The warning for Democrats is based on the idea that the GOP leadership tried to ride the enthusiasm and zeal of the Tea Party and wound up losing control of the party to a bunch of nihilists and fascists. But this warning seems out of place if the base isn’t asking for out-of-the-mainstream policies, but actually more nearly the opposite.
Now, if you’re an incumbent Democratic officeholder, it may not matter so much why you lost in a primary election. If you were too liberal or too conciliatory or too moderate, you still lost. When the base is this angry, incumbents are a natural target for its wrath. And so incumbents definitely should be concerned. But it’s far from clear how they should react.

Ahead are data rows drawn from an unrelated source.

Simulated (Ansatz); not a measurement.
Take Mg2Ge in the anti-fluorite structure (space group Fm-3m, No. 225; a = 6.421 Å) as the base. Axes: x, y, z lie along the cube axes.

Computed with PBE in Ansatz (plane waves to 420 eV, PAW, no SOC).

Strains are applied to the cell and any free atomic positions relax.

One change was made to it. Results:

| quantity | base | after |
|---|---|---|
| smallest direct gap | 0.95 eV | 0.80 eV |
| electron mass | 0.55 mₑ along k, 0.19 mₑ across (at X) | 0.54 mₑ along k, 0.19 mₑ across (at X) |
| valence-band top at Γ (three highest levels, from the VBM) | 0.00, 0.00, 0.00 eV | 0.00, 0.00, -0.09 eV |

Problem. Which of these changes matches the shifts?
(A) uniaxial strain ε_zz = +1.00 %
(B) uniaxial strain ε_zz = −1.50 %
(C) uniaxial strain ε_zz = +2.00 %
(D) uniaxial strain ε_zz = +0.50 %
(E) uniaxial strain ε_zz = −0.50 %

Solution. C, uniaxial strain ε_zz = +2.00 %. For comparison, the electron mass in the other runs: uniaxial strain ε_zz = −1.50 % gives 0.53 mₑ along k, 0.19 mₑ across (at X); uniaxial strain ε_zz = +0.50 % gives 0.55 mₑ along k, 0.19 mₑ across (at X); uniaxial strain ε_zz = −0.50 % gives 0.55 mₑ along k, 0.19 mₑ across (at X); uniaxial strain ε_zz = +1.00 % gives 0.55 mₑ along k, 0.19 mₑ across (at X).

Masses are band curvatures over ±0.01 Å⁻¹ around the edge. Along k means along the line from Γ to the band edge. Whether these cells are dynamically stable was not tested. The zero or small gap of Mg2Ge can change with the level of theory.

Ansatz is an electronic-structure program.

But I actually don’t much care how they react. The reason they’re in this predicament is that there is dissatisfaction with their lack of power, and they can’t wave some magic wand and fix that problem. They can fight battles they will lose and temporarily mollify those demanding impossible solutions, but they’ll only demonstrate their powerlessness once more. They’ll be back where they started, only with more bullet points in the negative column. The base will remain apoplectic no matter what they do, but only because it doesn’t realize or accept that the solution is to win elections and get majorities, not to ask the losers of elections to wield power that minority parties do not have.
There is no necessary contradiction between a party losing incumbents in primaries and winning a lot of seats at the same time. Jain uses the 2014 example of Republican political unknown Dave Brat toppling House Majority Leader Eric Cantor in a primary to demonstrate what might be in store for congressional Democrats in 2026. But 2014 was a massive midterm win for the GOP. Would you trade a single member of the Democratic House leadership for a huge midterm victory for the party?
And, again, unlike with Dave Brat, who was a true radical, the revolt against incumbents this time around doesn’t seem to be based in ideological insanity. People just want Trump stopped, somehow and some way. They don’t want business as usual. They don’t want Democrats voting to confirm unqualified radicals to cabinet positions or helping to fund the government when those funds are controlled by Elon Musk. These aren’t radical requests. They’re really a defense of the system.
So, if this passion for resistance is successfully tapped by the Democrats to win the midterms, I don’t think we should expect it to result in some Frankenstein’s monster of a party that no one can control that takes the country off in some disastrous direction. And if it costs some incumbents their jobs, I don’t think that’s a bad trade at all.
Bad things will continue to happen and get worse until the fascist regime is defeated. The congressional Democrats cannot defeat them on their own, so it’s up to the base to do it for them. I say, “Bring it on!”
If there is a corollary with the Tea Party, and it occurred to me this morning, it’s the anger we see in town halls directed at Republican incumbents. I think I used motivated reasoning to assume that the 2009-10 anger was astro-turfed, in much the same way GOP leaders are trying to wave away the fact that people are getting run off the stage in deep red areas.
I agree that there isn’t an ideological comparison to that anger, but the anger seems very reminiscent of 2009-10.
Democrats need to harness anger instead of trying to calm people down.
Go find an angry person who has a valid reason to be angry, and then tell them to calm down. See how well that works out.
The Democrats need to start calling Republicans the exact same thing Republicans have been calling Democrats for the past 30 years, and then run on that as values.
No Democrats are going to pick up votes due to an even more extensive set of Power Points going over the issues and how Democrats are right and Republicans are wrong. That shit is useless.
SAY that you’re going to bring back traditional values, delineate those values, and run on how Republicans are taking away your rights while shitting on your values.
If you’re a Democrat and you’re afraid of calling Republicans names because that was uncouth 40 years ago, you don’t belong in politics, get the fuck out and let someone else in.